The Dream: Wake up, workout before my two little girls wake up, and get them washed, dressed, fed, and out the door with enough time for me to grab a cup of coffee.
The Reality: Wrangling my daughters through breakfast, getting dressed, remembering their backpacks, and hunting for a missing stuffed monkey — set to the tune of my two-year-old’s deafening tantrum that ends only after I hand her off to the preschool teacher. Was I so tired I could’ve crawled in the backseat for a nap? Yes. Did I miss her like crazy? Also yes. And that much deserved coffee? Not a chance as I jetted to a nine-hour meeting marathon.
This scenario may sound familiar, especially among millennial woman. In 2016, we accounted for 82% of U.S. births. Add to that the fact that millennials are the largest generation of the U.S. labor force, and it’s no surprise that juggling motherhood and career has become a focal point of so many conversations.
I know it all too well. I gave birth to two daughters within two years while working as an executive at a thriving Bay Area tech start-up. Finding work-life balance was a never-ending swing of rocking it in one area, then flopping everywhere else. Just when I thought I had it all together, there was something that knocked me off my game — a work deadline, a case of hand-foot-and-mouth rampant at my daughter’s school, you name it.

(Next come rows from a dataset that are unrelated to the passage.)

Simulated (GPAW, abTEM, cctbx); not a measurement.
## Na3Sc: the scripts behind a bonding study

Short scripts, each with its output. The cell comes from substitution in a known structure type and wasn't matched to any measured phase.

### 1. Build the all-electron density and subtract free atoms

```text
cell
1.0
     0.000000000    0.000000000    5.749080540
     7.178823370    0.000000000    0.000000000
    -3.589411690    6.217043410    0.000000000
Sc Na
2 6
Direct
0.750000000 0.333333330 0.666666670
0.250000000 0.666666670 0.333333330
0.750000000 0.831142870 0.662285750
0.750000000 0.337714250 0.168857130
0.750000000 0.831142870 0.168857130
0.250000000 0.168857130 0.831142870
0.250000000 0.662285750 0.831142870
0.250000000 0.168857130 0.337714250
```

Oddly enough, I found my balance in the most contradictory way: by starting my own company. In December 2018 I launched FitOn, an app-based fitness platform that offers high-end workout classes like cardio, strength training, HIIT, and yoga. It stemmed from the realization that I wasn’t prioritizing myself and began how many companies do — by trying to solve my own problem (no time to exercise). And through that journey of working myself to the ground, having the epiphany, and doing something about it came five seemingly simple habits that have helped me become a more successful colleague, wife, and mother.
Habit #1: Audit your personal and professional to-do lists
I spent the last 5 years in my career as an executive at FitBit. As the responsibilities grew, so did my family. I had two girls under the age of 4 and quickly got used to my new schedule: waking up by 7 AM, working on my laptop, attempting to squeeze in a workout (and usually failing), getting the kids ready for the day, attending meetings until 6 p.m., then spending an hour or two with the girls pre-bedtime before getting back online again. It makes me tired just typing that out.
What was missing was anytime for myself, not even 5 minutes. I was putting everyone else’s needs before my own, whether it was my kids, boss, colleagues, husband, or family. I know I’m not alone. The modern woman has to be a career-driven, educated, organized, family-oriented, and oh yeah, ideally physically fit too. Add children to the equation and it’s no wonder working mothers are more stressed by a whopping 40 percent. The world expects you to work like you don’t have kids and to parent like you don’t work, I recently heard someone say.
It’s not that I wasn’t trying. There were times when I almost had it all “together.” Then came a new work deadline, another runny nose, or an unexpected business trip. The distractions would continue with a few hundred emails, dozens of Slack messages, and several text messages from my mom. The walk, haircut, or gym class I had in mind? Forget it. That began to take a toll on me and I realized something’s gotta give, and for once it wouldn’t be me. That meant taking a hard look at my daily routine, minimizing the running around (hello, grocery delivery!), and reacquainting myself with, well, myself.
Habit #2: Do the things that spark joy
You might have heard Marie Kondo’s mantra of keeping only the things that spark joy. The same should be held for experiences. For me, fitness gives me that happiness and has always been a huge part of my life. My dad lives for tennis, my mom is a Pilates instructor, and I was a group fitness fanatic in my teens and early 20s. I’d spend hours — yes, hours! — at the gym with my friends. I also craved that social experience. We got together almost every night after work for a sweat session.
But then came a busy career, and when I had kids? Game over. The commute threw a wrench in my schedule, so I squeezed fitness in where I could: walking on conference calls or lifting grocery bags as makeshift weight-lifting. Considering how much I loved working out, I wasn’t doing very much of it.
It dawned on me that at-home fitness would be my solution, but I either got lost in YouTube, felt like I was watching content out of the 80s, or was bored following gifs of someone doing a pushup. My husband would laugh as I spent 20 minutes to find a 20-minute workout, but nothing had the high-end feel I craved or instructors who were motivating. That’s when it hit me: I could start my own online fitness platform, create workouts I wanted, make it look beautiful, and hopefully inspire other busy people like me.
With my new business, I can take dance, cardio, HIIT, or strength workouts in between meetings, while the kids were playing nearby, or in a hotel room during work trips. And we all know it — endorphins are no joke. Those 5, 10, maybe even 20 minutes of moving my body give me a boost no caffeine or cat nap could duplicate. It’s energy and stress relief in one. After that, meetings, family time, and even tantrums feel easier.
Habit #3: Admit you’re lonely — and do something about it
We don’t talk about it enough, but it needs to be said: Being a woman and mom today can be incredibly isolating. I can be knee-deep in work or surrounded by screaming kids running circles around me for the entire day yet sometimes still feel utterly alone.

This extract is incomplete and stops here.